Monday, July 20, 2009

Self-Destruction as Art
The National Review cruise around the Mediterranean these last ten days included Rome, Dubrovnik, Corfu, Ephesus, Athens, all places where our civilization took shape. Ruins from the classical period, mosaics and painted rooms, medieval fortresses, churches and cloisters, sculpture, pictures, variously amount to a statement of what mankind at its best can create, and what these works tell us about ourselves and why they are worth visiting and preserving. And then almost the first thing I encounter back on shore is the obituary in the Daily Telegraph of one Dashiell Snow. This told a sad story, but more than that, it was a negation of everything we’d been seeing and doing on the way round the Mediterranean, a sort of anti-cruise.

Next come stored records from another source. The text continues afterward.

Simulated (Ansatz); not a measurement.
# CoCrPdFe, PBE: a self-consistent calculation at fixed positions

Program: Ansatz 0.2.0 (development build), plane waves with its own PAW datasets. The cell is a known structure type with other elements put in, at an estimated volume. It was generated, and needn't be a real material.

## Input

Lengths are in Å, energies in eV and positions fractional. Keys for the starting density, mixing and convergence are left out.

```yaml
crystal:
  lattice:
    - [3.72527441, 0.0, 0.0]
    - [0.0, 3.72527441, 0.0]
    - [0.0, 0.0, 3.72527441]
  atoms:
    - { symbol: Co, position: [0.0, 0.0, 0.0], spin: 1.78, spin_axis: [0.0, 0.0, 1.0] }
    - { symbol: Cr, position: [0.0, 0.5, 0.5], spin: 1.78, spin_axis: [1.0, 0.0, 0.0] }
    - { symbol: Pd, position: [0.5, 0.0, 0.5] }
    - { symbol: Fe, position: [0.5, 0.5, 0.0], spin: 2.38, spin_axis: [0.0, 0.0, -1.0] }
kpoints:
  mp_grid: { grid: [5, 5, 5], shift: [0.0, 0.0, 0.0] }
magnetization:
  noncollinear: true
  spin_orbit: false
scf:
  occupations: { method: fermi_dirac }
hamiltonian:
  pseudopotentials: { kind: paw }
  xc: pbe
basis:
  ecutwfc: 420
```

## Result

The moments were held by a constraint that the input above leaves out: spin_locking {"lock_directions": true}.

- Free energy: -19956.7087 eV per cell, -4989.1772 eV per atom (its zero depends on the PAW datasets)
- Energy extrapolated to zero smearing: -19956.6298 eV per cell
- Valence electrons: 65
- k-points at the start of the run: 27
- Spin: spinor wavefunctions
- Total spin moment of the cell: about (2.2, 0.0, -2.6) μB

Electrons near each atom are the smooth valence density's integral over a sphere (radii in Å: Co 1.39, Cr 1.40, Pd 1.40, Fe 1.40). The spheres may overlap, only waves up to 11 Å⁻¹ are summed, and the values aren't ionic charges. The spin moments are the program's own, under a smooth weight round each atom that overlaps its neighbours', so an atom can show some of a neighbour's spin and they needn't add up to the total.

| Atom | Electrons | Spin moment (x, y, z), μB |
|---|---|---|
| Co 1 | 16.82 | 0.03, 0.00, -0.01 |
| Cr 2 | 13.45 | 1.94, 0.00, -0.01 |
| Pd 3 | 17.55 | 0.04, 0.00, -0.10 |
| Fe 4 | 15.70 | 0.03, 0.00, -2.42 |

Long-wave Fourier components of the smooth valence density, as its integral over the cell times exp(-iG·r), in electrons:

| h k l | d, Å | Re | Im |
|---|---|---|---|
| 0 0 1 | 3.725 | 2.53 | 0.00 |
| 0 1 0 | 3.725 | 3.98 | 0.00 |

I had never heard of this poor Dash Snow, needless to say. He had been born in New York in 1981, into the very well known de Menil family, heirs to the Schlumberger fortune that comes from oil and related technology, and collectors of art as well. Here was one of the lucky ones for whom privilege was a birth-right. And what did he make of it? Already at 13, he had to be sent to reform school in Georgia. Soon he was stealing, drifting to the lower East Side in Manhattan, drinking himself silly, and then starting the “Irak graffiti crew” specialising in theft and in daubing walls. Through pursed lips, the Telegraph says the photographs these people took were “explicit portrayals of the sexual and drug-taking excesses of his circle,” and they “created a popular stir.” Hedge-fund managers, visual-arts editors, gallery owners, and such like, thought he was one of the most talented artists in New York. But this involved shredding phone books, blankets, and curtains, to make “a hamster nest” in which to curl up and take drugs. Once he destroyed 2,000 phone books over five nights. A drug overdose killed him at the age of 27.
What a mirror held up to our times! For Snow himself, it is possible only to feel pity. What he was doing has nothing to tell other people, but was merely bad mannered, devoid of anything imaginative, creative, and human. The de Menil wealth probably gave him some sense that he didn’t have to work but was free to indulge in whatever he liked. For the fawning gallery owners and visual-arts editors, though, it is possible only to feel rage. Those who flattered and encouraged Snow should properly be held responsible for his degradation and early death. Everything he did was bogus or self-destructing, and they called it art.